Jakub Flasz’s review published on Letterboxd:
It doesn’t really take a genius to identify two defining aspects of Noah Baumbach’s filmmaking career. He has been consistently drawing from autobiographical experiences, the most prominent, direct and discussed ad nauseam example of which would be his parents’ divorce in The Squid And The Whale. Though, it has to be noted that within the landscape of these inspirations he has repeatedly revisited the theme of a family (or a relationship) in crisis in Margot At The Wedding, While We’re Young and The Meyerowitz Stories (New And Selected); this is the first aspect. The second one has to do with Baumbach’s filmmaking style being – perhaps involuntarily at times – permeated with pieces of homage to Woody Allen. The reason I consciously used the word ‘involuntarily’ is because it is possible, though in my opinion unlikely, that the stylistic symmetry between Baumbach and Allen is a by-product of their symmetrical upbringing. After all, he is also a New Yorker who draws from his own experiences, writes himself into characteristically neurotic intellectuals and drops them into scenarios that are simultaneously very simple and surprisingly complex; manufactured yet relatable. Therefore, I have always considered this parallel to hold water and maybe occasionally deployed it as a means of criticizing Baumbach’s work, because I believe that a conscious attempt at emulating anything is most often asymptotic to the original – it can never equate it in quality nor surpass it. Marriage Story proves it is possible after all.
Woody Allen has always idolized Ingmar Bergman and often referred to him as the foremost inspiration for his own work. From Annie Hall to Love And Death, Hannah And Her Sisters, Husbands And Wives and more, he has consistently saturated his stories with Bergman-esque detached cruelty needed to balance his comedic proclivities and thus give his movies a characteristic bittersweet aftertaste. By extension, Baumbach’s work has always seemed as though it was trying to tap into the same groove, but it always ended up drawing from Allen as opposed to Allen’s source of inspiration. While still generally effective, Baumbach’s movies have always remained somehow derivative as a result because they were essentially playing telephone with Bergman’s work. This time Baumbach succeeded in reaching through Allen and connecting directly into the source, thus turning Marriage Story into his own personal piece of homage to Scenes From A Marriage; in fact, he even included a little tip of a hat to Bergman in one scene where Adam Driver’s Charlie looks at framed photographs on the wall and the camera focuses for a second on a commemorative newspaper clipping of a review of Charlie’s and Nicole’s (Scarlett Johansson) stage adaptation of said miniseries-turned-film!

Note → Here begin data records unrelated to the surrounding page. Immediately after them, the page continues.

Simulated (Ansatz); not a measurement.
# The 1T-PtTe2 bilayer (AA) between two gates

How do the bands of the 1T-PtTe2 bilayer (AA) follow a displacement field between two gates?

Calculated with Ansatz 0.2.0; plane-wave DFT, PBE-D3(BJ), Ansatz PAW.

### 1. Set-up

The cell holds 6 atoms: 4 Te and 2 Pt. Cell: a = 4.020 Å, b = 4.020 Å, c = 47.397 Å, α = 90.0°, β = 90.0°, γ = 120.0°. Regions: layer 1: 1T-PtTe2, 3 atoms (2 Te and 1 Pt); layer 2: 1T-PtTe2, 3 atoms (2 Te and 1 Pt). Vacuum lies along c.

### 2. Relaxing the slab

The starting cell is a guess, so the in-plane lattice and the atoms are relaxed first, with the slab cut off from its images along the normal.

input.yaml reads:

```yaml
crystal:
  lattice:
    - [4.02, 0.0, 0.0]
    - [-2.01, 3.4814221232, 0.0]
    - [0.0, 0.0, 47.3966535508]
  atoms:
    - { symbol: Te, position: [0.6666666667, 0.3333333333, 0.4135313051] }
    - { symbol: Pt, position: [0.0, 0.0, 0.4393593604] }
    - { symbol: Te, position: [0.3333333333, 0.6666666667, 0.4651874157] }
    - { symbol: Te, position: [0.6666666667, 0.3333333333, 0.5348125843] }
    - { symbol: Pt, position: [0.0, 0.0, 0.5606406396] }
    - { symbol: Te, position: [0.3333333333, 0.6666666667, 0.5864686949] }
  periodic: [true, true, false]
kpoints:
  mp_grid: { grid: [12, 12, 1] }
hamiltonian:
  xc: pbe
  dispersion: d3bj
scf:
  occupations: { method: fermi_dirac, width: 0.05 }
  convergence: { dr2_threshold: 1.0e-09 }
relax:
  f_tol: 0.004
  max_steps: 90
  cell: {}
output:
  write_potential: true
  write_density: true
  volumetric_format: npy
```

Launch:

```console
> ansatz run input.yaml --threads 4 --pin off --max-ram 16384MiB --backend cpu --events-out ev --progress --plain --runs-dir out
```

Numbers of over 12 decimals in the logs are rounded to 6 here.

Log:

And I have to say that Baumbach really pulled it off. Marriage Story is an absolutely haunting, heart-rending masterpiece that triumphs immeasurably thanks to the filmmaker’s ability to ride the line between his typical Allen-esque approach to writing, that can be too loquacious, verbose and literary for its own good, and the type of writing this story required, which is pre-eminently rooted in an attempt to mirror real life as closely as possible. As a result, the film is simply teeming with absolutely unforgettable scenes where both Johansson and Driver were allowed enough space to spread their wings and fought – like boxers in the ring – for stage supremacy using their whole acting arsenal, from small character nuances that are really easy to miss all the way to grand physical exchanges with fists going through walls, tears streaming down cheeks and barrages of venomous words.
Suffice it to say that Marriage Story truly succeeds in deconstructing the painful process of a marriage crumbling apart, which Alan Alda’s character likens to dealing with somebody dying without a dead body ever making an appearance. In fact, Baumbach rightly applies the Kübler-Ross model commonly referred to as the five stages of grief as a structural skeleton for the characters’ arcs. The surgical meticulousness with which the filmmaker progresses through all these stages – denial, anger, bargaining, depression and acceptance – is in my opinion what truly gives the story its strong Bergman-esque aroma that simultaneously unsettles the audience and compels them to see this crisis through together with Nicole, Charlie, and little Henry who was invariably trapped in the crossfire between warring adults.
This is why Marriage Story is such a tour de force on all fronts. Not only is this film such a devastating study of how the lives of two people, thus far intertwined into a tight double helix of responsibilities and emotional interdependence, come apart in torturous pain that may have also been at least partially inspired by Baumbach’s own experience of divorcing his first wife, it is predominantly a triumphant ode to one of Bergman’s grandest achievements. This effectively means that Baumbach has finally punched through the ceiling of being a low-rent Woody Allen. This film puts him in the same league with Allen’s Husbands And Wives, Richard Linklater’s Before Midnight and Robert Benton’s Kramer Vs Kramer as a masterful example of dissecting human relationships and packaging this process into a story that is relatable, unsettling, compelling, honest and artistically accomplished.